No one in a break up is an inherently bad person. No one. Ok. There's always the exception. But for the most part, everyone has their side, their story, and their truth. So how do people come out the other side? How can couples that separate — especially those with kids and joint custody issues, get back to being friends? And is it even possible for ex-couples to stay amicable during the ‘no that’s actually my Lagostina set’ argument or worse, the inevitable ‘I think I’ve met someone’ bombshell?
Let’s face it. No matter how cool we play it there’s a duality to relationships.

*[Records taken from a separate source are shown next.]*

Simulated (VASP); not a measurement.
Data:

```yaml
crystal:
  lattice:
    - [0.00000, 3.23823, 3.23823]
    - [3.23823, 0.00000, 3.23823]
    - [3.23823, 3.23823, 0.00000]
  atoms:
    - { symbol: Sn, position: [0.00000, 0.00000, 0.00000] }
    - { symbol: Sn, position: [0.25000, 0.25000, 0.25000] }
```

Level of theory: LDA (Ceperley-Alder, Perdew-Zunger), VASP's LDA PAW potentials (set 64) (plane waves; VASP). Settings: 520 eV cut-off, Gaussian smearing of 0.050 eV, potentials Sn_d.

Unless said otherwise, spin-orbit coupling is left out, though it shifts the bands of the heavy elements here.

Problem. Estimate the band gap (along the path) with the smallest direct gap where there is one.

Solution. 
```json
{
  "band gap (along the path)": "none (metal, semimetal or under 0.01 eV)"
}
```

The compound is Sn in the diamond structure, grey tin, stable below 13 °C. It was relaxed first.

When they start you’re catapulted into an exuberant, giddy kind of grinning seizure. You’re enthralled and terrified. You rush in, but you’re hesitant. There is a desperate need to categorize and define, and an equal desperation not to — to just let things play out.
When relationships end, you just want to move on already. Jump ship. Sever things cleanly and be a free agent. But you also peer over your shoulder. Extend sad laurels of peace and often guilt and grief. You want things to be ok for them, even as you realize you might not really care if they are. You make allowances for them driven by pangs of past generosity, and at the same time bristle to have your own rights heard.
Then just when you think you’ve got a handle on it, throw in the ‘who gets that sofa’ conversation or the ‘well, actually that was my crock pot..’ argument and things get even more interesting.
The coup d’etat though is the conversation that feels like a top rope body slam to whoever is on the receiving end. Even if you’ve been broken up for years. Even if you already kind of know.
“I think I’ve met someone.”
I’ve been thinking about this recently. A lot. Hubs and I are moving on. So how long is it before we hear someone says it? Who’s going to go first? What happens if the super-clean, amicable, separation that we’ve fought so hard to maintain degenerates into a complete shit show?
I sometimes sit there and swirl this around in my brain wondering how I’ll react. Or how he will. Will there be shock? Anger? Friendly acceptance? Relief? I don’t know. Will we bounce between all of those emotions no matter who takes the leap first? Probably. But can we still be friends?
I know I will always share co-parenting with my Ex, and I will always want to be amicable. I do very much want to be able to continue joking and laughing with him –if I could somehow excavate all the good things about our relationship and just sort of transmogrify them into something else I totally would.
Like Hubs & Kat V.20 “The Platonic Sitcom Ex-Couple” (Tagline: “New and Improved: Now with No Weirdness!”)
The truth is, as long as we both work so hard to be friends, as long as we try to keep each other happy as we let each other down slowly (gingerly figuring out the division of assets, coordinating custody schedules, etc.) the more we’re going to build resentment. Or worse, in our well-meaning attempt to be ‘nice’, we’re just going to reinforce the kind of unhappiness that drove us apart in the first place.
So is it possible to get to a place where we’re friends? Where we’re both living separate, happy, fulfilling lives, in great new relationships, and loving every minute of co-parenting our amazing Baby Girl?
Can we survive the ‘That’s my DVD!” and the “You’re DATING?!” conversations? What about the mediators, arbitrators, or lawyers?
And the bigger question is… are we meant to?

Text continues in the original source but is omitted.